Stuff, Stuff, Stuff

I’m one of those people who is always working on several things at once, and I have to have all of my task components out where I can see them.  This means that like millions of people out there, I use the famous File By Pile system.

The obvious problem with that method is that one always has a constant supply of messes.  And alas, one invariably loses Important Things under other Important Things, which can lead to the frantic I’m-On-A-Mission hunts to locate whatever.  (I have gotten smarter over the years; we now own about eight pairs of scissors, which means we can usually find two or three at any given time.  Of course, no one else ever borrows my lefty scissors, so they remain nicely sharp, but then I can’t blame losing track of them on anyone else, either.)

Another end result is that some tasks will take more than a day, and when stuff sits out for any length of time, it simply becomes part of the scenery and is no longer noticeable. You can physically see the stacks of papers laying atop the books in the bookcase, but you don’t notice them as things out of place because they are in a semi-permanent “temporary holding place”. This is how AD/HD people have terribly cluttered houses and offices: lots of ongoing projects, the tendency for things to become invisible to awareness, and of course, the inertia of task paralysis when it comes to cleaning things up.

Actual cleaning isn’t hard. It’s not the running the vacuum across the floor, nor swiping things with a tacky dusting cloth, nor wiping down tables, nor mopping floors. Rather, it’s getting to these surfaces, because first one must put a gazillion things away!

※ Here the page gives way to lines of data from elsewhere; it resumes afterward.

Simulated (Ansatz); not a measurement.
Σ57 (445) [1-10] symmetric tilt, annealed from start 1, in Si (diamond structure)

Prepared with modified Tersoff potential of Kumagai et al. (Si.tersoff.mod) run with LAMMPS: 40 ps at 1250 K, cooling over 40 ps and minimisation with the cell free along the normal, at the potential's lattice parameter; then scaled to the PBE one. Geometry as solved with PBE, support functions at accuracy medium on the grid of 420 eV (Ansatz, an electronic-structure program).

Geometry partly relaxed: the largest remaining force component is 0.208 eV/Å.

Putting stuff away can lead to terribly recursive bouts: taking the socks from the living room to the laundry and starting a load of laundry and going to the bedroom to get hangers for the dried clothes and picking up the full waste-basket while in the bedroom and dropping off the hangers atop the washer and finding a pair of undies stuck down between the washer and dryer and setting down the waste-basket to go fetch the yardstick to retrieve the garment and reaching underneath the hutch to grab the yardstick that has fallen down and finding some pieces of junk mail and another stray sock that have gotten kicked under there but not finding the yard stick and throwing away the junk mail and taking the sock up to the laundry and then realising that you still haven’t found the yardstick and then looking for it in the coat closet and having a basket of gloves and hats fall off the shelf and picking them up and …

Getting around all these endless loop-de-loops requires temporarily putting a laundry basket at the bottom of the staircase. All the stuff going up gets dumped in there to be distributed after I’m done vacuuming. That way, all the assorted dirty clothes are dropped off in one trip, all the hair elastics are returned to the bathroom cup in one trip, and so on. The basket interrupts the loop-de-loops by collecting things, and then allows me to visit each of the upstairs rooms just once.  With any luck I won’t find a newsmagazine I’ve not yet read and get sidetracked by the editorial cartoons.

We also have a series of stacking drawers in the kitchen, one for each person. When I’m picking up, I just drop the miscellany in each person’s drawer for them to deal with. “Can’t find it?  Did you check your drawer?” I have also put a waste paper basket right by where the mail lands, so the junk mail gets tossed immediately instead of defaulting to the “get around to that later” that rarely happens.

Of course, there’s a pile of paper on my desk.  It’s mostly stuff I’m working on right now, and stuff I mean to be working on.  Back when I was a freelance writer for magazines and newspapers and worked from home, I finally realised that I would have to implement some traditional office procedures.

No, I didn’t make myself clean off my desk at the end of each day.  However, I did start my Friday mornings by going through my pile and sorting it out.  (Initially I tried to do this on Monday mornings, but I really don’t have that much self-discipline or masochism, so it got bumped to Friday mornings.) That’s when I forced myself to do the filing – I hate filing papers in file drawers, but even I finally realized that putting away a few pieces of paper once a week was much less tedious than waiting until the pile was thicker than the Sunday newspaper.

That’s also when I rediscovered bills I’d had to postpone paying due to cash-flow issues, bank statements to balance, little scraps of paper with cryptic notes to myself about new article ideas, magazines I meant to read, catalogs I could probably toss, and other workaday ephemera including an occasional mislaid paycheck that wanted depositing – I’m not brainy like Einstein, but we do have that in common …

Now if you’ll excuse me, I must go vacuum the living room while I still have half an impulse to do so, and it remains visible.